Is that actually happening, however?
eu funds and the croatian economy
“The problem with the growth of the Croatian economy is that it is not, for now, spilling over in that direction. Looking at the Croatian economy in 2025, people should be able to really see that something is fundamentally changing in society and the economy for the better. Otherwise, we’ll only have the superficial dynamics that only benefit capital owners and rentiers while this “anomaly” created by EU money lasts, and that will be for the next two to three years,” stated Lovrinčević.

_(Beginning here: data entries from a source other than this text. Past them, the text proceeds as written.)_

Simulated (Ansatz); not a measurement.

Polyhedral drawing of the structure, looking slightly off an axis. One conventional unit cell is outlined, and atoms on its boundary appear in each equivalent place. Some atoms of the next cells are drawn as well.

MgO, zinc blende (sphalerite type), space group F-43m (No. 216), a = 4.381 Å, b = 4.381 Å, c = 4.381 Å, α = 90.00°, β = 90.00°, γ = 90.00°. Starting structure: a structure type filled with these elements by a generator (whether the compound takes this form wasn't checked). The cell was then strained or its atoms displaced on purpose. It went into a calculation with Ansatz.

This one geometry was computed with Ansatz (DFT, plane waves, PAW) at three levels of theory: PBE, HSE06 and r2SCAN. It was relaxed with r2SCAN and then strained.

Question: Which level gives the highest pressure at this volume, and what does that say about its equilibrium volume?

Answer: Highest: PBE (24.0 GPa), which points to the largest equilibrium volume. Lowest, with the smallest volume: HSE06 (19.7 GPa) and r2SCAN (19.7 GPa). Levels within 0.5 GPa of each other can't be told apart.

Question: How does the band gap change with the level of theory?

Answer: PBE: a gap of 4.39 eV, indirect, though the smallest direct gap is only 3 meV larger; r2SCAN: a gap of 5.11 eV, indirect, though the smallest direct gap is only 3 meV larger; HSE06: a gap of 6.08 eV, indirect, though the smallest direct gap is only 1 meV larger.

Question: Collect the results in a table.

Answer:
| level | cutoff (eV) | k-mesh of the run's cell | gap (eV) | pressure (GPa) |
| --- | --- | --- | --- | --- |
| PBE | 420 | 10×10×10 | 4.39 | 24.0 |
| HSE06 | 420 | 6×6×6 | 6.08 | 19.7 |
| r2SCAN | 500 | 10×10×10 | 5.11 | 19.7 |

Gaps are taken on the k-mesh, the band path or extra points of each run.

Once the pool of EU funds dries up, the Croatian economy could once again find itself faced with old, well-known and never-actually-resolved structural problems. These were attempted to be addressed through the National Recovery and Resilience Plan, or at least that was the initial intention. How deeply or cosmetically they actually worked is yet to be seen. If ever.
Croatia isn’t the be first, nor will it be the last to miss the opportunity to use EU money to jump on the convergence train towards the European average. The now somewhat infamous examples of Spain and Portugal are well known, as is that of nearby Greece, which was highlighted as a golden example before it became the enfant terrible of the entire Eurozone.
“The problem is that the EU fund honeymoon period has a limited duration of several years. In Croatia’s case, the inflow of EU money reaches about 3.5 percent of GDP, which corresponds to almost complete annual growth. It all depends on what you do with that time and money, in other words, what’s left when it dries up. But then it’s too late because others get the opportunity and swoop in,” concluded Lovrinčević.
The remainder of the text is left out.